Sey Young: Think It Over

Sey Young: Grandpa's cussing a shock

Family today just too bland

I heard my very first curse word from my grandfather when I was 8 years old. Now, don't get me wrong; I had heard the odd profanity here and there on the school bus or on the school playground, so I was no stranger to what my mother called vulgar language. But growing up, my father never even so much as used the word "heck," my mother prided herself on proper language, and Sundays were spent on a hard pew at the Baptist church. So, it took a summer visit to see my grandparents in St. Petersburg to expand my vocabulary horizons.

I was sitting with my grandfather watching a baseball game on the television one beautiful Saturday afternoon, the rest of the family having gone off on various other entertainments. Suddenly we heard the loud sounds of bus air brakes hissing to a stop out in front of the house. Looking out, my grandfather and I watched a thin, graying woman get off the bus, carrying a large package with a ribbon around it. " * * * *!" came a four-letter epithet out of his mouth. "It's Esther!" he next exclaimed in a voice that seemed to combine despair and disgust in a single emotion. I was thrilled. It seemed that a whole world previously unknown was opened to me. My Pop had said a curse word!

Esther was my grandfather's younger sister. After her husband died, she came up with the ingenious plan of having free meals and lodging most of the year. She would take an old department store dress box and fill it with two weeks of clothing. Then she would descend on various relations in and around St. Pete, via the city bus. Surprise was obviously a key component of her game plan, and apparently, she had not adequately spaced out the last visit.

Thriftiness ran in that family. When his mother died, my grandfather and his brother Lloyd built their father a garage apartment at Lloyd's house for him to live in. My grandmother would save a week's worth of the St. Petersburg Times for him to line the entire apartment floor with newspaper. Once a week he would throw the old papers away and reline his floor with fresh paper. Housekeeping complete.

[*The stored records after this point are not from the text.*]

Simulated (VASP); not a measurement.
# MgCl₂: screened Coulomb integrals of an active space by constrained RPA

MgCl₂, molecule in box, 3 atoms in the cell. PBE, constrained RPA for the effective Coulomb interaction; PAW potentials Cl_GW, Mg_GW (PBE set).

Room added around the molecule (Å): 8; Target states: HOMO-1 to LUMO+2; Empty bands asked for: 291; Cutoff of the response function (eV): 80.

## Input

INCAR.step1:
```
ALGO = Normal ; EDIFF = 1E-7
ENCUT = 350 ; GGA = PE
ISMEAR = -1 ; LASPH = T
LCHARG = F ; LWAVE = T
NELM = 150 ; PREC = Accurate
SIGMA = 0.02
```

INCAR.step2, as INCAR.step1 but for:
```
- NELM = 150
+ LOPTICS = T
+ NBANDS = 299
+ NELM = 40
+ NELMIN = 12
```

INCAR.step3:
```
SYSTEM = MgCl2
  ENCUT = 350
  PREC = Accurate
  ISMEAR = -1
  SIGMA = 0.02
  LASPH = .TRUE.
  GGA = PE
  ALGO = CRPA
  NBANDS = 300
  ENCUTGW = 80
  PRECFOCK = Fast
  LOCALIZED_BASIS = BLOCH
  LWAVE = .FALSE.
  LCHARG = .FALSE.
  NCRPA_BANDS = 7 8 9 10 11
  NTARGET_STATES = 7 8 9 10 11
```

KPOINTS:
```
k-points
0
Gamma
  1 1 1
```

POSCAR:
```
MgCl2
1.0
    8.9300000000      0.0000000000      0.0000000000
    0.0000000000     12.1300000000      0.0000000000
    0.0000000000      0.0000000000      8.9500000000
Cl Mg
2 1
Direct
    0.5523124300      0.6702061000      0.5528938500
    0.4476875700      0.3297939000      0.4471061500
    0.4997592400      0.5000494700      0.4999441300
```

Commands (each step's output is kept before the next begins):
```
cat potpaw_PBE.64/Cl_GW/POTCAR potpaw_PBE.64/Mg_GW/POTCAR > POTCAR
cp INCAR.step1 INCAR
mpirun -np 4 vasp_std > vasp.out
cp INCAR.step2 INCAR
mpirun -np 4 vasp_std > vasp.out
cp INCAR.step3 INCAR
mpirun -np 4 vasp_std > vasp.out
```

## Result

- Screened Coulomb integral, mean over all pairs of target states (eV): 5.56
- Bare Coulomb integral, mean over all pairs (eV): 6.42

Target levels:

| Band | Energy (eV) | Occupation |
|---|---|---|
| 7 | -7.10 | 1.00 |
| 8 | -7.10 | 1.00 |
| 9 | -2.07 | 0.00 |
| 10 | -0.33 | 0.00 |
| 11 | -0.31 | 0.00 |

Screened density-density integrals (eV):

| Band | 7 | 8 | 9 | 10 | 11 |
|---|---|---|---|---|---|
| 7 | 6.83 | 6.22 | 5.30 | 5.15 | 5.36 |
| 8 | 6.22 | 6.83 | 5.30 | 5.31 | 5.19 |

Uncle Lloyd was an interesting man in his own right. He ran a trading post out in the Everglades for years as a young man, trading with the Seminole Indians for fish, pelts and an assortment of contraband. Later he and one of his sons built a landing strip out in the Glades and charged planes landing fees with no questions asked as to their destination or cargo. He finished out his life managing a motel in Key West that was popular with the Navy sailors stationed there. Now that's an uncle!

My grandfather's older sister in St. Pete was named Fleeta. A big-boned, plain-faced woman, she was a mystery to me; she had been married five times. Her charms escaped me as she seemed very severe, unfriendly to children, and had no apparent sense of humor. She spent her days knitting doll clothes for the extensive collection of 12-inch plastic dolls she displayed in every room of her small house, all dressed in every conceivable nursery rhyme story setting and many military figures from history to boot. She didn't sell them, just churned them out like an assembly line. And absolutely no touching!

All are long gone now, replaced by a bland but respectable bunch of relatives who drive Teslas and eat kale. They don't even cuss. My poor kids.